What Happens When Spreadsheets Meet Big Data?
Spreadsheets were an early driver for PC use because they were easy to use and fit a wide range of problems. Those same characteristics make them a good option for working with big data as well.
1010Data’s trademarked term, the “Trillion Row Spreadsheet” ™, captures the aspiration of cloud-based spreadsheets. Clearly the days of a 32K row limit in a spreadsheet are in the past, but just being able to load data into a spreadsheet is not enough. A key question about big data spreadsheets is, “what can we do with the data once it’s loaded?”
For starters, by moving large data sets to the cloud, you have the scalability that comes with cloud infrastructure. Even the most powerful desktops have more restrictive limits than a set of cloud-based servers when it comes to the amount of data they can manipulate.Since the 1010Data offering is modeled on spreadsheets, you retain the visual metaphor of rows and columns that is so familiar to many users.
Also, unlike batch-oriented processing systems, such as Hadoop, spreadsheets are interactive. This can help improve exploratory analysis because it promotes more what-if types of analysis than you might find in batch-oriented processing systems.

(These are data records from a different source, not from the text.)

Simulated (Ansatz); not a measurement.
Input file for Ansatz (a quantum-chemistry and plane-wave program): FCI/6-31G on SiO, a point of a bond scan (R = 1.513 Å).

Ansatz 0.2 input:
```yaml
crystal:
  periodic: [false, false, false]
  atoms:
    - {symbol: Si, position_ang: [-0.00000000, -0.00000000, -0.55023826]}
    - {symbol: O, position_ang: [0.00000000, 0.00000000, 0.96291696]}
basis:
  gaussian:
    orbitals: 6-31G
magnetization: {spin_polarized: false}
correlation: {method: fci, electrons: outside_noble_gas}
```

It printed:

One of the advantages of cloud-based systems is that they promote collaboration and data sharing. The 1010Data spreadsheet supports access controls which allow users to share data with other users, including those outside the organization.
Datameer offers an analytics platform which leverages Hadoop for the backend and a spreadsheet interface for the frontend.Analysts do not need to master the details of MapReduce or learn a data manipulation language such as Pig to work with Hadoop.The Datameer spreadsheet interface maps data sources to worksheets allowing one to readily integrate data from multiple sources.
In addition to conventional spreadsheet features, such as a library of functions, the Datameer spreadsheet supports joins across data sources.Like the 1010Data spreadsheet service, Datameer’s product is schema-less so end users can work across data sets and data types. This places more responsibility on the end user to ensure columns used in joins are logical choices and that data is consistently represented in the columns.
Spreadsheets are also basic visualization tools and the same holds true for their cloud-based big data analogs. Cloud-based spreadsheets for big data include components for tables, graphs, maps, tag clouds and other visualizations.
As your analysis tasks become more complex it will be important to track the provenance of your results. For example, you may load data from your enterprise applications, integrate it with third-party demographics data and join that to other data provided by your business partners. Once you have integrated these multiple sources you may want to share your results with others.
No doubt there will be questions, such as where did this result come from? what conditions were used to filter the data? and what transformation was applied to the raw data? Datameer spreadsheet includes a feature that tracks your workflows and can display a visual representation of steps used to derive a result.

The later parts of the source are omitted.